By LK Hewlett
BASSETERRE, St Kitts (WINN) –The Organisation of Eastern Caribbean States (OECS) Authority, the highest decision-making body of the nine-member sub-regional bloc, has responded to the recent Organization for Economic Cooperation and Development (OECD) report that listed five of its members for tax evasion concerns with regard their citizenship by investment (CBI) programmes.
The OECD flagged Antigua and Barbuda, Dominica, Grenada, Saint Lucia and St Kitts and Nevis among 21 countries as operating citizenship schemes that potentially pose a high-risk to the integrity of its Common Reporting Standards (CRS). The CRS requires financial institutions to report financial information of account holders who are citizens of OECD member countries in an effort to fight tax evasion.

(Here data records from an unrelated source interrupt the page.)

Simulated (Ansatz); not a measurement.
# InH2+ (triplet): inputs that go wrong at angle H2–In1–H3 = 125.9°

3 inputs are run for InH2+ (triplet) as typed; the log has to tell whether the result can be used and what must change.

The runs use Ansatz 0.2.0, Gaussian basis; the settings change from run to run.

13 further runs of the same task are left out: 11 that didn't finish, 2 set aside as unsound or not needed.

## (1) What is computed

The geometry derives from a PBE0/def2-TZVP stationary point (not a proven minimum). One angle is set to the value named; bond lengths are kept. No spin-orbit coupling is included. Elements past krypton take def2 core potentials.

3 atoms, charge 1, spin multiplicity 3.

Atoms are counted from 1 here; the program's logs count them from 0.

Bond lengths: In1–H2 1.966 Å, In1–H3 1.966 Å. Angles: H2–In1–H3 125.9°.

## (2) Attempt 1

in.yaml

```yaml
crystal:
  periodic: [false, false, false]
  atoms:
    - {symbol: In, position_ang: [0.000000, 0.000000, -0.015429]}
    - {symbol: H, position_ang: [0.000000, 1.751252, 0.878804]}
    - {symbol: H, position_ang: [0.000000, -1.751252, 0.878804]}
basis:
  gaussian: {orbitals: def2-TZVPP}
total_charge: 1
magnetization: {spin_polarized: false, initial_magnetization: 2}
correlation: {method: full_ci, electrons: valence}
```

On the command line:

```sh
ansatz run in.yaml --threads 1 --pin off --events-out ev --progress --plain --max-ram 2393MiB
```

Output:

According to the OECD, these CBI schemes can be potentially misused to hide applicants’ assets offshore by escaping reporting under the CRS and in particular, the IDs or other documentation such as passports obtained through these schemes can potentially be used to misrepresent an individual’s jurisdiction of tax residence and endanger the proper operation of the CRS due diligence procedures.
Following the recently held 66th meeting of the OECS Authority in St Vincent, current chairman of the OECS, prime minister of St. Vincent and the Grenadines, Dr Ralph Gonsalves, indicated that the matter was discussed by the leaders and certain actions agreed upon.
“We had a long discussion and all the arguments have been marshalled to make sure that we take aggressive steps to show the unreasonableness of the OECD position, and at the same time, the countries themselves undertake to look to see areas in their citizenship by investment/resident by investment programmes where there are areas in which there may be any limitations where those can be strengthened. So there was a good and long discussion as you’d expect on a subject like that, particularly consequent upon the OECD statement,” Gonsalves said.
Against the backdrop of the OECD’s statements, Transparency International, a global anti-corruption organization, has urged the European Union to review its visa-free agreements with those Caribbean jurisdictions that operate cash for citizenship programs.